← Back to Reviews

Battleship Potemkin

Battleship Potemkin (Sergei Eisenstein, 1925)

Amazing...this old Soviet era, silent film is outright amazing. I couldn't believe how innovative the cinematography was. I mean this 94 year old film put to shame many a modern CG block buster. The director Sergei Eisenstein was a genius. He did something I've hardly ever seen in a movie scene, and that's shooting the POV, from the different points of view.

Take the famous Odessa staircase sequence. We see the townsfolk in their initial joyous unification, flooding into the port area to see the heroic sailors of the Potemkin...And they flood in droves! Then we see from their POV the approaching troops with guns drawn and bayonets fixed...And then we're treated (if that's the right word) to what it would look like if we were in the shoes of the approaching military. We then see down those same stairs at the people below are being shoot in cold blood....Then of course, there's the famous third POV of the baby in the carriage as it helplessly rolls down those long stairs. Impressive stuff!

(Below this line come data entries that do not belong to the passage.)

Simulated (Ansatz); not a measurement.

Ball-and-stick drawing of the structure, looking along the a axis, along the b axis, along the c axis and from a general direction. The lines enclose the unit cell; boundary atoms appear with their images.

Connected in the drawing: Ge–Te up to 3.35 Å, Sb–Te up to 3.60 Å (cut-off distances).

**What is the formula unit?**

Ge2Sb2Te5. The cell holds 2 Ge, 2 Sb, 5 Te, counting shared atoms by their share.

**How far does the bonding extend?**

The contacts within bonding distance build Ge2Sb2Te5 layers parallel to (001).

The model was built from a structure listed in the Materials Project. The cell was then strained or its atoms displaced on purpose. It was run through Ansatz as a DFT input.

Visually the film is so impressive I had a real hard time just settling on one image (so I didn't!)...There's so many stunning shots in this film. I loved the use of extreme close-ups on the faces of the Russian people and what a story those weathered faces told. The director really packs emotions into those close-ups.

I'm sure some will complain that this is heavy handed propaganda. But that's what makes the film so special. It's a window back into an important period of human history. This 1925 film tells of the 1905 mutiny aboard the Czar's naval ship. But in a much broader scope it glorifies the efforts of Russian serfs, who were throwing off their yokes of servitude. The people are embracing a revolution that promised to free mankind once and for all, by delivery equality. And in 1925 the promise that Soviet communism brought to the downtrodden masses was still heady with optimism. Later under the brutal dictatorship of Joseph Stalin that dream would turn into yet another form of horrendous servitude and tyranny. And yet I can't help but feel the optimism of the Russian people in 1925 as they dreamed of a better life for themselves and their children.